AudioStreamingCapabilities describes audio streaming support.

type BaseEmbeddingProvider added in v1.1.6

type BaseEmbeddingProvider struct {
	ProviderModel string
	BaseURL       string
	APIKey        string
	HTTPClient    *http.Client
	Dimensions    int
	ProviderID    string
	BatchSize     int
}

BaseEmbeddingProvider provides common functionality for embedding providers. Embed this struct in provider-specific implementations to reduce duplication.

func NewBaseEmbeddingProvider added in v1.1.6

func NewBaseEmbeddingProvider(
	providerID, defaultModel, defaultBaseURL string,
	defaultDimensions, defaultBatchSize int,
	defaultTimeout time.Duration,
) *BaseEmbeddingProvider

NewBaseEmbeddingProvider creates a base embedding provider with defaults.

func (*BaseEmbeddingProvider) DoEmbeddingRequest added in v1.1.6

func (b *BaseEmbeddingProvider) DoEmbeddingRequest(
	ctx context.Context,
	cfg HTTPRequestConfig,
) ([]byte, error)

DoEmbeddingRequest performs a common HTTP POST request for embeddings. Returns the response body and any error.

func (*BaseEmbeddingProvider) EmbedWithEmptyCheck added in v1.1.6

func (b *BaseEmbeddingProvider) EmbedWithEmptyCheck(
	ctx context.Context,
	req EmbeddingRequest,
	embedFn EmbedFunc,
) (EmbeddingResponse, error)

EmbedWithEmptyCheck wraps embedding logic with empty request handling.

func (*BaseEmbeddingProvider) EmbeddingDimensions added in v1.1.6

func (b *BaseEmbeddingProvider) EmbeddingDimensions() int

EmbeddingDimensions returns the dimensionality of embedding vectors.

func (*BaseEmbeddingProvider) EmptyResponseForModel added in v1.1.6

func (b *BaseEmbeddingProvider) EmptyResponseForModel(model string) EmbeddingResponse

EmptyResponseForModel returns an empty EmbeddingResponse with the given model. Use this for handling empty input cases.

func (*BaseEmbeddingProvider) HandleEmptyRequest added in v1.1.6

func (b *BaseEmbeddingProvider) HandleEmptyRequest(
	req EmbeddingRequest,
) (EmbeddingResponse, bool)

HandleEmptyRequest checks if the request has no texts and returns early if so. Returns (response, true) if empty, (zero, false) if not empty.
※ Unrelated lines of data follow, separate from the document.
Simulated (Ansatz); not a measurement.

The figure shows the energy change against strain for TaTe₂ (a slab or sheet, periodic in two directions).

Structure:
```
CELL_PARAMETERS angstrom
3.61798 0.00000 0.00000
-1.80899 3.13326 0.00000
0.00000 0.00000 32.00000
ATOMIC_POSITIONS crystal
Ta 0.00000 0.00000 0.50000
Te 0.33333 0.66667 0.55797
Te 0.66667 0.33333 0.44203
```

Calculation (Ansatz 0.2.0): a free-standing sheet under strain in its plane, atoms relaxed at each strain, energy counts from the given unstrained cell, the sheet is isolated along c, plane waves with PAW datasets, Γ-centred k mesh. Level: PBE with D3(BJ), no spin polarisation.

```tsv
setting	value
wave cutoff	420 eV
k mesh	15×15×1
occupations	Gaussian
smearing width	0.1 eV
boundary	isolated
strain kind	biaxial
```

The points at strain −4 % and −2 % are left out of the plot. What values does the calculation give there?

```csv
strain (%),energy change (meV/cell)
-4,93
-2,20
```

func (*BaseEmbeddingProvider) ID added in v1.1.6

func (b *BaseEmbeddingProvider) ID() string

ID returns the provider identifier.

func (*BaseEmbeddingProvider) MaxBatchSize added in v1.1.6

func (b *BaseEmbeddingProvider) MaxBatchSize() int

MaxBatchSize returns the maximum texts per single API request.

func (*BaseEmbeddingProvider) Model added in v1.1.6

func (b *BaseEmbeddingProvider) Model() string

Model returns the current embedding model.

func (*BaseEmbeddingProvider) ResolveModel added in v1.1.6

func (b *BaseEmbeddingProvider) ResolveModel(reqModel string) string

ResolveModel returns the model to use, preferring the request model over the default.

type BaseProvider added in v1.1.0

type BaseProvider struct {
	// contains filtered or unexported fields
}

BaseProvider provides common functionality shared across all provider implementations. It should be embedded in concrete provider structs to avoid code duplication.

It carries two distinct HTTP clients: `client` for request/response calls (Predict, embeddings, etc.) which honors the configured request timeout, and `streamingClient` for long-lived SSE streams (PredictStream*) which has Timeout=0 so the client does not impose a wall-clock cap on streams. Liveness for streams is bounded separately by the IdleTimeoutReader wrapping the response body (see StreamIdleTimeout) and by context cancellation from the caller's deadline.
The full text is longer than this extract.